AS long as Zimbabwe does not create an enabling environment for its citizens, especially those living here, the property market will remain as quiet as it was at the beginning of the year, sa
ys Real Estate Industry of Zimbabwe (REIZ) president Abraham Sadomba.
“I believe institutions and individuals will continue with the wait-and-see attitude they had at the beginning of the year,” he told property consultants gathered in Masvingo for their annual general meeting last week.
“In terms of the residential property values, I believe they will remain stable in line with the demand in the housing market. However, one must be prepared for a sudden jump in values if economic fundamentals change. This is because the gap between the cost of construction – which has always been higher than the cost of buying an existing house, and is increasing in line with inflation and the open market values – is widening. There is however a lot of activity in the sub-sector where houses are being sold for between $50 million and $150 million. This activity will tend to increase values in this seb-sector.”
He said for industrial and commercial properties, increases in open market values were currently being pushed by increased net rental values rather than demand and supply factors.
“The situation will continue to the end of the year,” he said.
A spokesperson for Guest and Tanner told businessdigest in an interview that there was little response on the residential property side because individuals were cash-strapped.
“There are limited loans available for customers,” he said. “Banks are offering about $120 million and this can only be used for houses in high density suburbs such as Kuwadzana and Budiriro. There are no takers for houses in the $200 million range because there are few cash buyers due to limited amounts being offered by banks.”

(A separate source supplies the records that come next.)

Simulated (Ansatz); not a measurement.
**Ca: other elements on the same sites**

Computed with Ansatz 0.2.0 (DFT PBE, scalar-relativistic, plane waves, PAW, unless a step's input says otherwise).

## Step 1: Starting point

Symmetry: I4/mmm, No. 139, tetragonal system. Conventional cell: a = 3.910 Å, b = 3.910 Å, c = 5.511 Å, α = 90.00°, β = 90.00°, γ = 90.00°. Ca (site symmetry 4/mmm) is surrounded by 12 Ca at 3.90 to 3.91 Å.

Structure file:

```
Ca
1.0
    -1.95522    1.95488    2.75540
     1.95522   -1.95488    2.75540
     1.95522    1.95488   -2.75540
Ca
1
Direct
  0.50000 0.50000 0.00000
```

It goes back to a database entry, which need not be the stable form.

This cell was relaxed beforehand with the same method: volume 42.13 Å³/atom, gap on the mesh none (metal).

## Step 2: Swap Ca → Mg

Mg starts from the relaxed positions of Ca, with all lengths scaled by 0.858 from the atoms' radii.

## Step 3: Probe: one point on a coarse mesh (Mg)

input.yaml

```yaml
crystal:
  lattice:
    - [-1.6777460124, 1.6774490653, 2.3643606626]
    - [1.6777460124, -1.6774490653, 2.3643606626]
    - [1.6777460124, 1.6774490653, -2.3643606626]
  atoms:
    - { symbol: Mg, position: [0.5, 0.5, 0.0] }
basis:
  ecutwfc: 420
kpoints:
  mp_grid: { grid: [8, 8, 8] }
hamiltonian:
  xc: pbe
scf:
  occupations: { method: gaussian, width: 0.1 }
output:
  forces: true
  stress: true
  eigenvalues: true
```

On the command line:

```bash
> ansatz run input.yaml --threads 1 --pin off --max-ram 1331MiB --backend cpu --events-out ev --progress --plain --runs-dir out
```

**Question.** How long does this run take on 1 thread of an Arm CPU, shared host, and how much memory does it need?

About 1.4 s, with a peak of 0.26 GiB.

A spokesperson for Southgate and Bancroft, on the other hand, said residential property sales had picked up and prices would be increasing soon if the situation remained the way it is.
“Just follow the trend of the Zimbabwe dollar against the other major currencies and you will be able to see what is actually happening in the property market,” he said in an interview.
“There are good sales in the commercial area. Our flats, for example, have been completely wiped out because many bank employees were given money to buy properties.”
He said high density suburb houses were now fetching between $80 million and $160 million, middle income between $160 million and $250 million, while upmarket properties were now ranging upwards of $500 million.
Stands in plush suburbs such as Borrowdale and Highlands are fetching $1 billion.
Sadomba said in June 2003 when he took over as president of REIZ he felt encouraged because he had the feeling that “I was going to lead a group of wealthy or prosperous professionals”.
“A lot of our key staff/professionals were leaving the country for ‘greener’ pastures outside Zimbabwe,” he said.
“While this was generally the sad state of affairs I felt encouraged because I had a feeling that I was going to lead a group of wealthy or prosperous professionals. I had this feeling because our profession is unique as sometimes we prosper whether the general economy is doing well or badly. In the year 2003 our professionals engaged in the various disciplines – valuations, agency, property management and property development – and were very busy despite the poor economic conditions that were prevailing.”
Sadomba said the hazy conditions prevailing in the property market when he took over as president remained until the end of November 2003.
“Towards the end of November 2003 the property market was affected by high interest rates which put an end to demand from those who were purchasing properties for speculative purposes – individuals and institutions alike,” he said.
“The financial services sector was also faced with liquidity problems. Interest rates rose overnight to more than 600%.”
He said the high interest rates reduced activity in the property market by those who had access to cheap money.
“It also reduced the amount buyers wanting to borrow from building societies could afford,” he said.
Sadomba said there was a lot of uncertainty in the market with some sellers holding on to their properties in anticipation of higher prices.
Estate agents contacted say the situation has not changed.
Some potential purchasers stopped looking, expecting property prices to go down as they were anticipating that those who had purchased property for speculative purposes using cheap money would dump their properties on the market to settle their debts.
“In general, at the beginning of the year buyers and sellers adopted a wait-and-see attitude and as a result there was no meaningful activity in the market,” Sadomba said.